When we think about careers, we often ask the wrong questions. The answers are the easy part; it's getting the questions right that's difficult. The question isn't, "What do I want to do with my life"— because that begs you to identify a profession. The question should be: "What kind of life do I want to live?" I've always been willing to take advantage of exciting opportunities to follow my passions. If you make decisions that way, there tends to be a good match between your skills and interests and a given job.

How have you maintained a healthy balance between your work and personal life?

I made the decision when our first child was born that I wanted to do three things. First, I wanted to be successful professionally. I cared about my passion. Second, I wanted to be a very active and engaged father. I actually spent the first year of our first child's life at home with her. And third, I wanted to have an egalitarian marriage as defined by our generation. That didn't leave time for anything else. So in a way I'd say, yes, I managed to blend work and family really well. But all my hobbies went out the window.

In my early forties, I had a major health scare that came out of nowhere. I made some radical lifestyle changes for which I will forever be grateful. I took up yoga, took up meditation—what people now call mindfulness—which I've loved. It's become another passion in life, and I've had time to explore it.

I took my first VP-level position early in my life. I would not have survived this long in VP roles, or presidency roles, if I had not found balance because these jobs will eat you up. Unlike when you're in more junior roles, where your job is to get work done, in a senior role your job is to make good decisions, or reasonable decisions in unreasonable circumstances. Being centered and balanced is crucial to doing a good job.
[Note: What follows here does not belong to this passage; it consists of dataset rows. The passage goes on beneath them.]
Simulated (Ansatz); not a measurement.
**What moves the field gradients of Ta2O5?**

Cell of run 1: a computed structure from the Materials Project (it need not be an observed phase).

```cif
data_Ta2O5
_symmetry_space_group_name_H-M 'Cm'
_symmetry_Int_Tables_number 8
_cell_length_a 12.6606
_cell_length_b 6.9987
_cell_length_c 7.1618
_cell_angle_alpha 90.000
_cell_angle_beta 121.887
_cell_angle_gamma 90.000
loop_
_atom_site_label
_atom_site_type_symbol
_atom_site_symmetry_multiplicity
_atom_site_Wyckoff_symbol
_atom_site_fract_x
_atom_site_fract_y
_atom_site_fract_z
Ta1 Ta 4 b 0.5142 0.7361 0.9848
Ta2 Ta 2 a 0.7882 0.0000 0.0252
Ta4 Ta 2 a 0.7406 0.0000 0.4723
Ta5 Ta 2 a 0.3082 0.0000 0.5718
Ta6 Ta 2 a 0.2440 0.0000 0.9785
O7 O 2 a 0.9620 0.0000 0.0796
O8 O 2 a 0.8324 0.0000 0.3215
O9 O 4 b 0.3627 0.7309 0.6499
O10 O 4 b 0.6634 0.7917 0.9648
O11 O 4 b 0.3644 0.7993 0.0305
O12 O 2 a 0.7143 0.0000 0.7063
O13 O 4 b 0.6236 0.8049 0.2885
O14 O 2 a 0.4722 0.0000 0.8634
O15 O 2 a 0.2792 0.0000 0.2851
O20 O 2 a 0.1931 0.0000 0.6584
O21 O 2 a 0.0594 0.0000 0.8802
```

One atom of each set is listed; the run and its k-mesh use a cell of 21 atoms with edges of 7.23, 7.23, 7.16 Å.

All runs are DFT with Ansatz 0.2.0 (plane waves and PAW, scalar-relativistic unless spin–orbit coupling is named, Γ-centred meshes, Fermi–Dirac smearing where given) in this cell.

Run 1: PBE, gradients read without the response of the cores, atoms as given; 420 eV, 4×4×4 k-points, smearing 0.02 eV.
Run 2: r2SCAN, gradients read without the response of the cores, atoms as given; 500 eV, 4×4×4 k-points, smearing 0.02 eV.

What are the major day-to-day activities of your current position?

They fall into a couple buckets. One is the crisis of the day. World Learning operates with more than 1,000 employees in seventy countries. Universities have their own complexity. The nonprofit world in general—whether it's the academic world, or NGO world, or the exchange world if you're running an organization of size and any history—you're not running a business, you're almost the mayor of a town. A mayor is probably a better analogy than anything else. But it's inevitably dealing with the crisis of the moment.

The second is what I call good management, which is doing the blocking and tackling for your team. You hire good people; you make sure they have good plans that are aligned with what is good for the organization. Part of my job is coaching the team, keeping them aligned and successful.

The third is most important because if you don't do it, then nobody else will do it. And that's the long-range visioning that's connected to resource development. Where is your sector going over the next three to five years, so that you can position your organization to be healthy and thrive in that environment?

Are you involved in community service?

We all have an obligation to make sure our fields stay healthy, so I serve on the boards of the Alliance for International Educational and

Cultural Exchange and InterAction (see chapter 6 for both), and the board of Vermont Campus Compact. We have to see ourselves as a community of organizations and as working collectively to shape the world in ways that promote our missions.

What is your best advice for developing effective networking skills?

I have some close friends who are just masterful at going to a cocktail party and walking away with fifty business cards and then following up. Their LinkedIn is going all the time. But that's not me.

You build your networks by doing good work with people. I've tried to develop deep relationships with trust and respect, as opposed to a lot of thin relationships. There's not a right or wrong here, but I think matching the style of networking to your personality is important.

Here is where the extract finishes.